Grey streaks, dark roots, self-grown face masks, and prison-style buzz cuts have all featured prominently as people learn to cope without professional help.
But as governments around the world start to ease certain restrictions, businesses like hairdressers and salons are slowly gearing up for accepting floods of customers desperate for repair jobs.
There’s already been a rush for haircuts in Denmark as lockdown restrictions have eased, and also in Singapore, as the government there announced an extension of lockdown
South African hairdressers and salons are divided on how this will play out locally, though.
“I reckon there will be an influx of clients coming in after lockdown,” says Craig Johns, owner of The Lobby Hair Shop in Woodstock. “Especially those people who’ve previously coloured their hair. And I think we’ll see lots of gents, too – I reckon there are lots of guys who’ve had a hack, and are now needing some help.”
Hermanos, a barbershop in Cape Town’s CBD, has also received feedback from desperate clients, some of whom have requested online assistance.
“We have had a number of requests to do ‘virtual’ tutorials,” says founder Stephan Geitlinger. “While the idea may be sound in theory, it is very difficult to put into practice.”
For Geitlinger, this confirms how valuable barbers and hairdressers are to many people.
“We predict that there will be a fair amount more respect and value placed on these expertise as a whole once this settles down,” he says.
Paul Ndimayo, who owns Masai Twist Beauty Salon in Midrand, says some of his clients have even requested house-calls – which he has had to decline.
“It is difficult for me because on the one hand you want to maintain your relationships [with clients], whilst on the other, you have to respect the law,” says Ndimayo. “It is very tough, but we do not have an option.”
Ndimayo’s salon is famous for its Masai Twists that take two to three hours to finish. Requests for these have become increasingly popular over traditional braids, which can take double that or more to plait.
Large chains have also seen an increase in people desperate for professional intervention.
Sapna Naran, group marketing manager at Sorbet, says some people have suggested the chain of beauty salons runs a competition for the worst home hair cut.
“This isn’t something we want to capitalise off,” she says, “So instead we are trying to equip people with guidance on things like how to remove gelish nail polish at home, until we’re able to do it for them in our stores.”
Supporting hairdressers during lockdown
Independent hairdressers and barbers have seen an outpouring of support for their businesses during the unprecedented lockdown period.
Unlike some others, it’s an industry that simply can’t pivot into online or work from home, says Hermanos’s Geitlinger.

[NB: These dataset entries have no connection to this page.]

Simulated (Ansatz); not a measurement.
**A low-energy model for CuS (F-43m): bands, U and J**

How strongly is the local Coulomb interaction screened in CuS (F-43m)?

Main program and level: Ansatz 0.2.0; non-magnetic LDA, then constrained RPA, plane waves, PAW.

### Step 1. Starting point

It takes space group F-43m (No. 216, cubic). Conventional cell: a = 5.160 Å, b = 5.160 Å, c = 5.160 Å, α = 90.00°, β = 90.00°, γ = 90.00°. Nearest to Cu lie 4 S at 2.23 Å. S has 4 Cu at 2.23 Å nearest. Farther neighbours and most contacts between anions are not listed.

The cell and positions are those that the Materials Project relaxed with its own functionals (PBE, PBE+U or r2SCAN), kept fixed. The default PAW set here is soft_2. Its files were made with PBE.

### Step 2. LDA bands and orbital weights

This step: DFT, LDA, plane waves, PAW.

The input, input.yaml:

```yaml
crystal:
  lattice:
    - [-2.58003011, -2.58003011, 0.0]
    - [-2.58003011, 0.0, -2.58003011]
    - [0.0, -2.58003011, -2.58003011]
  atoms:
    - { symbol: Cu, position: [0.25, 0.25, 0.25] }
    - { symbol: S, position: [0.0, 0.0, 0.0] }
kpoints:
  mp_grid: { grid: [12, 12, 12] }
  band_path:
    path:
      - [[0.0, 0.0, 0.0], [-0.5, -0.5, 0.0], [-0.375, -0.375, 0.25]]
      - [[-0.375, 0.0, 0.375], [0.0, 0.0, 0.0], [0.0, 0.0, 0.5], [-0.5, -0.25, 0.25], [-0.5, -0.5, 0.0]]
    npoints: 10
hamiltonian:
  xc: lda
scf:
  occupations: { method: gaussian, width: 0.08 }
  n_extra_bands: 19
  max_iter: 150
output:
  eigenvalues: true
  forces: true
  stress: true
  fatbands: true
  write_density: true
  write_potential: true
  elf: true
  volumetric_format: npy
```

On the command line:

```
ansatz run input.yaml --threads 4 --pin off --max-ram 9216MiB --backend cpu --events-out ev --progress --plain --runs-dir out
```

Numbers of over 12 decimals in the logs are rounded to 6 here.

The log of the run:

“We have had requests from customers to pay outright for their service as part of their monthly budget, and include tips, without expecting any sort of credit,” says Geitlinger. “We have also seen a major uptake of vouchers being purchased from our online store, as well as products, which can only be redeemed or dispatched once the lockdown has eased.”
The Lobby Hair Shop chose not to offer vouchers. Instead, like many other small businesses, they are applying for the government’s various small business relief measures.
“A lot of stylists and salon owners out there are freaking out about how they can get cash flow or how they can get something going,” says Johns, “And vouchers are great in this regard. It’s keeping cash flow going with business and staff, so they can get paid in the present month.”
Coping with bad hair after lockdown
Salons and hairdressers who spoke to Business Insider South Africa are cautiously optimistic about customer numbers once lockdown regulations ease.
Sorbet is hopeful that customer numbers will pick up, but Naran says it’s still too early to know – they’re waiting for government confirmation before taking any bookings.
“I think we’re going to have a group of people who want to come in and get their nails and hair done,” she says. “The feel-good factor of the lipstick effect is a real thing!”
But she’s also aware that many people will be struggling financially, and those who aren’t may be uncomfortable visiting a place like a salon.
Savas Couvaras, owner of Savas Hair, is more bullish; he is anticipating an influx of customers to the store once lockdown regulations allow.
“The one thing we know for sure post lockdown is that we are going to be super busy,” he says. “Our stylists are pretty much fully booked for the first month.”
For Couvaras and his small team, this means they’ll be seeing around 600 clients in the first month.
Other smaller independent hairdressers are unsure around opening-month numbers – or their strategies.
The Lobby Hair Shop plans to “throttle” demand. No-shows normally means salons overfill the day with bookings, which is something they are likely to stop.
“We’re going to have to use a waiting list system, because we can’t see so many people and double book like we used to – the environment is going to be compromised,” says owner Craig Johns. “So I think we’re going to probably be seeing 50% less clients than our usual volumes – and we will then focus more on quality.”
Hermanos, which usually offers some barber-style walk-ins along with bookings, will likely restrict haircuts to prior-appointment only, so as to manage the number of people in the shop at any one time.
“We have always tried to remain dynamic in our approach to things, and we plan to adopt a flexible approach to trading when we are allowed to open up again,” says Geitlinger. “This may take the form of re-structuring how many staff work on one day and adjusting or extending our operating hours and times to accommodate for the influx of customers.”
Safety will be a priority. Expect face masks and lots of sanitisation.
As hairdressers and salons gear up to fix rogue haircuts and overgrown nails, they’re extremely mindful of safety.
“I think people are conscious about Sorbet’s stores being places of ‘high touch’,” says Naran.
For this reason, Sorbet intends to implement a raft of safety measures at their approximately 200 franchises. These include protective shields and face masks, regular sanitising, and maintaining a register of everyone who enters and leaves, in order to assist with any tracking and tracing required later.
Smaller operations are no less aware. All stores see masks, gloves, and regular sanitisation as the only way forward, and most are looking to limit shifts and stay open for longer hours to spread demand.
And until hairdressers and salons are clear on when and how they can operate, most still face the same predicament that everyone else in lockdown is currently facing.
“I was tempted to shave my own hair,” says Johns. “Ultimately I didn’t, because I realised that although I might be desperate for that feeling and freshness and resetting, short hair is often more maintenance than long hair. I think there are going to be a whole bunch of guys out there who find this out the hard way!”